Tokyo moves down one spot to #20 among Global Financial Centers

The 36th edition of Z/Yen’s Global Financial Centres Index (GFCI) has been published, and Tokyo gave up the rank it had gained six months…

Tokyo moves down one spot to #20 among Global Financial Centers

The 36th edition of Z/Yen’s Global Financial Centres Index (GFCI) has been published, and Tokyo gave up the rank it had gained six months ago, settling back just inside the Top 20. The point differentials among the Top 20 remain quite small, although the delta to fifth-place San Francisco has increased from 15 to 23 points.

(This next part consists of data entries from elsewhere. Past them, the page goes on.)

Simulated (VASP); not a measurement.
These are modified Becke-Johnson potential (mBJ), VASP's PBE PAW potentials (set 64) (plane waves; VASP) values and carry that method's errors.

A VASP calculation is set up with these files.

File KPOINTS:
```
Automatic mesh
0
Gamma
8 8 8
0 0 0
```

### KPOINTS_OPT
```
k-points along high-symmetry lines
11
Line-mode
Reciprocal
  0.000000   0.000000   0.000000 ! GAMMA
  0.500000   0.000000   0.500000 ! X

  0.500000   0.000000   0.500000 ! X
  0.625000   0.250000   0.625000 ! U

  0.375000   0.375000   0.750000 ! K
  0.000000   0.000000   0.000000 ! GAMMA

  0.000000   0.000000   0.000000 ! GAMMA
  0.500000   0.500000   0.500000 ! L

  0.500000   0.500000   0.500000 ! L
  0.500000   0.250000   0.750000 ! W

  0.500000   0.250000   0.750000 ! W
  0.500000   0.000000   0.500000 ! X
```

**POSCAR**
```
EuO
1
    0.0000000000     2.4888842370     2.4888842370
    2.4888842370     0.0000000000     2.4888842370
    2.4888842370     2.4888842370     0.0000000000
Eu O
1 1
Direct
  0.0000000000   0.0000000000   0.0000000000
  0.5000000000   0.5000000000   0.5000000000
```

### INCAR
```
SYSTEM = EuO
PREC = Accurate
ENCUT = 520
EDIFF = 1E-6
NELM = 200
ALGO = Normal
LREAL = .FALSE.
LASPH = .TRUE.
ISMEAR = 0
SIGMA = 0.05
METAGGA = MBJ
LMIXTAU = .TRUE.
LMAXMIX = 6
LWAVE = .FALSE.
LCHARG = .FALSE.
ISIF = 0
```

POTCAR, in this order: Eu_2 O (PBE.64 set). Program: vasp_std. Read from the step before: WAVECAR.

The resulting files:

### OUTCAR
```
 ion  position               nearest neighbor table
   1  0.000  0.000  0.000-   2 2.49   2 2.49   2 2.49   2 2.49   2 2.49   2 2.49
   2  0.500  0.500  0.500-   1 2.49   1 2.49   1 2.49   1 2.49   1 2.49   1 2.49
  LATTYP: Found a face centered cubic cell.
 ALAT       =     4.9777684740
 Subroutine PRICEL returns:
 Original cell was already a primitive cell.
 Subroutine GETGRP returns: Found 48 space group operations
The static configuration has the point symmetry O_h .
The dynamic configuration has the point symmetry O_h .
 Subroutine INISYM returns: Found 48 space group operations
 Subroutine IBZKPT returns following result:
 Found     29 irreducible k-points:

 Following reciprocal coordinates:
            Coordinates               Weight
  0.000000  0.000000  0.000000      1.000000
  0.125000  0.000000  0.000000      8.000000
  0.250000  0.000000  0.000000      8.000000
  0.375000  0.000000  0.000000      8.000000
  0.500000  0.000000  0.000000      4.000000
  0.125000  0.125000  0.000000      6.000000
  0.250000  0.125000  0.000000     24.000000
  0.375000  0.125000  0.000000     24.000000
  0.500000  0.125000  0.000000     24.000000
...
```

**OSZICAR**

The GFCI is the longest study of this kind, being published semi-annually and hence having 18 years of publication under its belt. The methodology combines 145 quantitative measures provided by third parties including the World Bank, The Economist Intelligence Unit, the OECD, and the UN, with 37,830 assessments of financial centers provided by 6,188 respondents to the GFCI online questionnaire.

From an all-time high third position in March 2020, Tokyo’s fall has been quite dramatic, via 4th place in September 2020 and 7th in March 2021, to ninth place in September 2021 and March 2022. Dropping out of the Top 10 in September 2022, and out of the Top 20 in March 2023, with a slight recovery over the past 12 months.

This also puts Tokyo into the eighth regional spot behind Hong Kong (#3, one spot up), Singapore (#4, one spot down), Shanghai (#8, two spots down), Shenzhen (#9, two spots up), Seoul (#11, one spot down), and Beijing (#18, three spots down). The only new entry into the Top 20 is Dublin at #14. Also, Osaka at #44 has gained three spots after falling in the previous two surveys.

Additionally, the GFCI assessment also asks respondents which centers they consider will become more significant over the next two to three years, with Seoul, Dubai, Singapore, London and Hong Kong leading the pack, while there is no mention of Tokyo among the fifteen highest ranked cities.

Among the five areas of competitiveness (Business Environment, Human Capital, Infrastructure, Financial Sector Development, Reputational & General), Tokyo regained its ranking for Human Capital (#10), and retained it for Reputational & General (#9, five spots up).

Similarly, across the eight industry sector sub-indices (Banking, Investment Management, Insurance, Professional Services, Government & Regulatory, Finance, FinTech, Trading), Tokyo nabs five Top Fifteen rankings, for Investment Management (#12), Insurance (#11), Government & Regulatory (#13), Finance (#11), and Trading (#14), three more than only a year ago, indicating an upward trajectory.

The methodology-driven ranking of the GFCI is augmented with financial center profiling that uses clustering and correlation analysis to identify three measures that determine a financial center’s profile along different dimensions of competitiveness (Connectivity, Diversity, Specialty).

The 10 Global Leaders surfaced by this profiling have both broad and deep financial services activities and are connected with many other financial centers. This list includes Tokyo, thus allowing us to keep propagating the “Global Financial City Tokyo” nomer with some honor.

Lastly, alongside the main GFCI index, Z/Yen also analyzes financial centres in terms of their FinTech offering. Here, Tokyo arrested its fall from 15th in September 2022 to 37th in September 2023 by moving up one spot despite losing seven points in the rating.